The FAA – Federal Aviation Administration, is promoting manual flight operations
The result of a recent analysis of flight operations has identified a dramatic increase in errors, incidents and accidents caused by lack of manual flight by flight crews, for this reason the government agency has issued a recommendation to all flight operators encouraging manual flight operations when appropriate.
Modern aircraft are commonly operated using autoflight systems (e.g., autopilot or autothrottle/autothrust). Unfortunately, continuous use of those systems does not reinforce a pilot’s knowledge and skills in manual flight operations. Autoflight systems are useful tools for pilots and have improved safety and workload management, and thus enabled more precise operations. However, continuous use of autoflight systems could lead to degradation of the pilot’s ability to quickly recover the aircraft from an undesired state.
Directors of Operations, Program Managers, Directors of Training, Training Center Managers, Check Pilots, Training Pilots, and flightcrews should be familiar with the content of this SAFO. They should work together to ensure that the content of this SAFO is incorporated into operational policy, provided to pilots during ground training, and reinforced in flight training and proficiency checks.
In a recent post, we were talking about this matter. http://www.cockpitchatter.com/are-we-pilots-losing-our-basic-flying-skills/
Famed pilot Captain Chesley “Sully” Sullenberger discusses the state of flight training through the experience of his near disaster on the Hudson River. Sullenberger says that pilot training has been cut to basic air regulation mandates, and aviators aren’t taught every flight scenario, including a water landing.
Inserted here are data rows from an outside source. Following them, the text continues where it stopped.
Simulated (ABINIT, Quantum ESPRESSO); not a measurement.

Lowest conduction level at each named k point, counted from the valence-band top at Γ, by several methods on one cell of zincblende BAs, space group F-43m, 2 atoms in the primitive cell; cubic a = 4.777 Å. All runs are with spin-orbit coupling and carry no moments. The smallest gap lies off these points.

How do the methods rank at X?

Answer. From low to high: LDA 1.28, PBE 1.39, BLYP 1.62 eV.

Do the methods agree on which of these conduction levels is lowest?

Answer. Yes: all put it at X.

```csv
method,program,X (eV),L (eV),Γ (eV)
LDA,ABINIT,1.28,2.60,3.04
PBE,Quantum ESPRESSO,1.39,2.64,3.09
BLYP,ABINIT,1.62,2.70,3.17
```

UND CFIs Mike Lents and Anthony Bottini team up again to bring our viewers the Cessna 172 UND Standardization lesson that’s all about turning the airplane, well, steeply. This video hits all the important points that are necessary to review before attempting the Steep Turn maneuver in the C172 at the Commercial Pilot level. Thanks to Ammar from Amman, Jordan and to Justin from Grand Forks, ND for submitting some great photos. Have Fun and Fly Safe!
Anthony Bottini, CFI, discusses the elements of a stabilized approach.
Days ago, I was observing how my junior First Officer was fighting to keep attitude, altitude, heading and airspeed where they were supposed to be meanwhile we were in a course to intercept the localizer. In the meantime I was telling him: – Good, Fly the numbers!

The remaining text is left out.